Plans for 160,000 solar panels at MoD Lyneham, to supply electricity for the new £230million Defence College of Technical Training, were unveiled at a public exhibition in Bradenstoke.

And they received a cautious welcome from those who saw the display.

Demolition work has already started at the former RAF base and the new college is scheduled to open in early 2016 with around 2,000 students and staff.

The panels, to face south towards the middle of the site, would generate 40 megawatts each year, enough to power the college and around 10,000 extra homes.

They would be 2.5 metres high and would sit on a plot roughly 90 hectares, north of the site’s main runway which is not needed for defence training.

Information boards at the exhibition yesterday said the scheme was part of a wider strategy to install solar panels on government estates.

They said: “The local electricity network cannot meet the power requirements of the new defence college when operational without significant upgrade working being taken.

“The site can accommodate an array of sufficient size to make the cost of grid connection viable. The topography of the landscape and the established hedgerows and trees around the site mean that it is well screened.

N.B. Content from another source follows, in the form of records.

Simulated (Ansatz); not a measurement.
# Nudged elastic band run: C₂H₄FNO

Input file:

“However there are some areas, particularly for Bradenstoke, where the array is visible for a limited number of view points, including a few residential properties and the play area of Holloway.”

Jenny Jardine, president of the local WI group, gave feedback to the MoD on plans for the training college as part of the Lyneham steering group and said the plans looked like a good idea.

She said: “I have been more than happy with what they have been doing with the changeover. We didn’t want RAF Lyneham to go, but this is the best outcome for our village.

“I think it’s been very well managed, I have been quietly impressed. The biggest thing is, are these panels going to last? But it says here they last 25 to 30 years, which is quite good.”

Parish councillor Lynn Thrussell also welcomed the plans.

She said: “We haven’t heard anybody complaining about it and normally we’re the first to hear.

“If they have to use the land for something it’s probably the best use, it could have been anything when you think about it. At least it’s going to be quiet there.”

Bradenstoke resident Pauline Aves said: “I think it’s a good idea, I’m all in favour of using up space that’s not going to be used for anything else.

"It’s not like having a wind farm, it’s going to be quite quiet.”

A planning application for the proposal will be submitted early this summer and if successful work to upgrade electricity grid connections at the site could start in autumn.

The solar panels, which are prefabricated, would take around six months to install. However this instalment could be phased over a period of time between 2015 to 2016.